FMG has previously stopped short of setting scope 3 emissions targets, arguing that it can't control the actions of its customers.

CEO Elizabeth Gaines said the company had been measuring scope 3 emissions, but the board had determined to set targets, which will be announced next month.

"We've been working with our customers on ways to reduce scope three emissions for some time," she told reporters this morning.

"But we do think the appropriate time now, given what we're seeing is that rapid acceleration of that transition to green energy, that this is a time to set those targets."

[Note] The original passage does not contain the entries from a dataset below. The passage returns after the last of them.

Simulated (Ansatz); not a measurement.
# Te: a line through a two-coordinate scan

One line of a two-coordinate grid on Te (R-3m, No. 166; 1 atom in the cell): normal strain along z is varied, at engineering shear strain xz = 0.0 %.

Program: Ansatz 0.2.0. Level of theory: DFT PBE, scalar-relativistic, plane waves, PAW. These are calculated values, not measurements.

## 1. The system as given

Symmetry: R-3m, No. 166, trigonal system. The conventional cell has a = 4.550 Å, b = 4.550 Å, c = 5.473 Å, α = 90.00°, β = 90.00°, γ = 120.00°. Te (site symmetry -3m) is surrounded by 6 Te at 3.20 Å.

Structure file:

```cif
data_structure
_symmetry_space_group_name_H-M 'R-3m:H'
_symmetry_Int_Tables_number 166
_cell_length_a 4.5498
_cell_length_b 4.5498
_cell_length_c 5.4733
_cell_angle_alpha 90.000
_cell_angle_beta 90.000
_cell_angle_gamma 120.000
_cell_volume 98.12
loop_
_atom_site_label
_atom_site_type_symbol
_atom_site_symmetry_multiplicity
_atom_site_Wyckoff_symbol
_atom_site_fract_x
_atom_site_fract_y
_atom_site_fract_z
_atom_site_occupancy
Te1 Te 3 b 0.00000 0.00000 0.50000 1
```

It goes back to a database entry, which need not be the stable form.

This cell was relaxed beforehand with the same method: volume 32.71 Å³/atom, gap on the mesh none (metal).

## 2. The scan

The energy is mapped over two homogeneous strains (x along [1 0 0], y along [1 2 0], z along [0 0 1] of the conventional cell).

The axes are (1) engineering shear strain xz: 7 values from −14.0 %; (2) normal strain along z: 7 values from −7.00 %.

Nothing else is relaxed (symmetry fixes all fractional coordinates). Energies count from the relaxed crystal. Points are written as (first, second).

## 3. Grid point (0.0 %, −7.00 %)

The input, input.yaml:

FMG chairman Andrew Forrest said the company had resisted calls to set the targets sooner until it had a strategy to achieve them.

"I would say, setting scope 3 targets without a strategy on how you're going to help your customers decarbonise is pretty vapid and pointless," he said.

"I mean, it ticks boxes and get people claps on backs and all of that, but it doesn't do anything.

"Fortescue resisted setting scope 3 targets until it had a concrete plan that could really help its customers decarbonise and we resisted market pressure, pointless market pressure, to announce scope 3 emissions when we had no plan we could execute behind that."

FMG subsidiary Fortescue Future Industries is aiming to decarbonise the steel-making process by 2030 by making green steel.

Forrest said green iron ore was the bigger step and FMG was determined to become the world's first major producer of green iron ore.

"We are working on a number of ways to create green iron ore and very high-grade green iron ore through various operations, particularly Iron Bridge, and we intend to prove that can be done, or not, well inside the 2030 time bracket.

"And as we have become confident in a plan, in a strategy that can be executed, now we can become confident that we will not join the queues of the vapid, the meaningless and those who green-rinsing either their careers or green-washing their companies through announcing scope 3 emissions when they have no idea whatsoever, how to get their customers to go green."

Gaines said the policy would build on FMG's history of setting stretch targets.

"When we set targets, we set targets with a goal to achieve them, and we've been industry leading in our target for carbon neutrality by 2030, so we spend less time worrying about what others are doing and more time focusing on what we can do, setting those stretch targets and making sure we have a pathway to achieving them," she said.

"So I think it's less about how our targets will stack up against others, it's more about the fact we will have a target, it will be an ambitious target as all of our targets are, and importantly, we will have a pathway to achieve that."

FMG shares jumped 6.6% to A$21.32 after the company reported a record full-year profit of US$10.3 billion.